Largest VM you backup?


Userlevel 7
Badge +3

Here’s one to find out who has the largest backup in the forums.

 

Currently my largest server I backup is 45.1TB.  

The largest one I had backing up was 115TB.  It took a while but worked fine.  I’ve been working on splitting it up in to multiple file servers to allow more concurrent streams to our backup/tape jobs.

 


45 comments

Userlevel 7
Badge +8

Something around 45 TB.

At this moment it is a 18 TB SAP Server and a 30 TB Exchange Cluster...

Userlevel 7
Badge +8

We have one client VM backing up that is 55TB right now I believe.  It takes a while too for that one. 😂

Userlevel 7
Badge +1

Oh God 😲! 
How many time to backup this one ?

For me the max was around 10TB.

Userlevel 7
Badge +8

Oh God 😲! 
How many time to backup this one ?

For me the max was around 10TB.

Daily… And the SAP logs at least every hour…

Backup is not the big problem after the initial full backup, I am afraid of a complete restore…

I have told the VM owner to split their VMDKs into several VMDKs with at most 1 TB size. So we can restore with several sessions and with one for these big VMs….

Userlevel 7
Badge +3

Wow, nothing as large as that. 5TB is our largest so far

 

Userlevel 7
Badge +3

My largest is about a 120TB file server….which is getting ready to grow as the client is starting to put a lot of 4k video on it.  It’s been rough getting it through error checking backup defrags.  Unfortunately, we don’t have enough space on the repo to setup incremental full’s due to size.  It’s a process…..and we’re still trying to find a better way for it.

Userlevel 7
Badge +3

Oh God 😲! 
How many time to backup this one ?

For me the max was around 10TB.

Daily… And the SAP logs at least every hour…

Backup is not the big problem after the initial full backup, I am afraid of a complete restore…

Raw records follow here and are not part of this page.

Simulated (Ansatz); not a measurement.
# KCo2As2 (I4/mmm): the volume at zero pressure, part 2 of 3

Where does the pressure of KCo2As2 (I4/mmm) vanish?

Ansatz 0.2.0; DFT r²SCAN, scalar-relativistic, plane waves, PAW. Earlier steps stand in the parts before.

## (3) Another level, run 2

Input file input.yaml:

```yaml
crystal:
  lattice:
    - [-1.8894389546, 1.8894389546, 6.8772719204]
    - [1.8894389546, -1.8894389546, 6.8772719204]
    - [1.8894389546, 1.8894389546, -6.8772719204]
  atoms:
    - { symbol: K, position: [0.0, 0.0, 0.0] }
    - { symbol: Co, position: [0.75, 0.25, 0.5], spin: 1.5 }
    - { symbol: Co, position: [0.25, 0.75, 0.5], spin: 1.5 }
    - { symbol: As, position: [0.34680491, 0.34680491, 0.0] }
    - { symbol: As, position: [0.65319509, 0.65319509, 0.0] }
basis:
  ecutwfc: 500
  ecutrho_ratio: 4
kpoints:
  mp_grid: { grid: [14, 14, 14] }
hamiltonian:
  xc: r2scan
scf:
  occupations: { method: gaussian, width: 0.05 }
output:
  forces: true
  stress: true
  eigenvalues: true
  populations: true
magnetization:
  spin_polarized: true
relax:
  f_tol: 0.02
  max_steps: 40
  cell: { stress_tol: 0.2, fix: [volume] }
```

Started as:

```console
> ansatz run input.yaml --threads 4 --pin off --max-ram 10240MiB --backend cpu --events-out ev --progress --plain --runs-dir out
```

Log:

I have told the VM owner to split their VMDKs into several VMDKs with at most 1 TB size. So we can restore with several sessions and with one for these big VMs….

 

I have this issue at work with growth, DFS has been a life saver moving stuff but trying to get other people to keep the VMDK’s down.  Every time I look someone seems to create 25TB+ VMDK files lol.

 

My biggest issue is Tape.   Even with 50 VMDK’s, its still a single VBK file.

 

Due to my many file servers I do weekly to tape as it takes a few days going to 8 drives.  If I were to din incremental they usually fail during that time.  I like having a weekly full incase I lose a tape or something catastrophic happens.

 

I hope in future versions of Veeam there is the ability to split a VBK file into multiple files for tape backup performance using multiple drives. 

 

 

 

 

Userlevel 7
Badge +3

My largest is about a 120TB file server.  It’s been rough getting it through error checking backup defrags.  Unfortunately, we don’t have enough space on the repo to setup incremental full’s due to size.  It’s a process…..and we’re still trying to find a better way for it.

Out of curiosity, how long do the backups and health checks, etc take?

Userlevel 7
Badge +3

Oh God 😲! 
How many time to backup this one ?

For me the max was around 10TB.

the 115TB took a few days to backup originally. the incremental were minimal, but it always made me nervous if I needed to restore.  Portability was bad too if I needed to move to a new repo etc.  

Userlevel 7
Badge +3

Oh God 😲! 
How many time to backup this one ?

For me the max was around 10TB.

Daily… And the SAP logs at least every hour…

Backup is not the big problem after the initial full backup, I am afraid of a complete restore…

I have told the VM owner to split their VMDKs into several VMDKs with at most 1 TB size. So we can restore with several sessions and with one for these big VMs….

 

I have this issue at work with growth, DFS has been a life saver moving stuff but trying to get other people to keep the VMDK’s down.  Every time I look someone seems to create 25TB+ VMDK files lol.

 

My biggest issue is Tape.   Even with 50 VMDK’s, its still a single VBK file.

 

Due to my many file servers I do weekly to tape as it takes a few days going to 8 drives.  If I were to din incremental they usually fail during that time.  I like having a weekly full incase I lose a tape or something catastrophic happens.

 

I hope in future versions of Veeam there is the ability to split a VBK file into multiple files for tape backup performance using multiple drives. 

 

 

 

 

Are you using GFS at all?

Userlevel 7
Badge +3

My largest is about a 120TB file server.  It’s been rough getting it through error checking backup defrags.  Unfortunately, we don’t have enough space on the repo to setup incremental full’s due to size.  It’s a process…..and we’re still trying to find a better way for it.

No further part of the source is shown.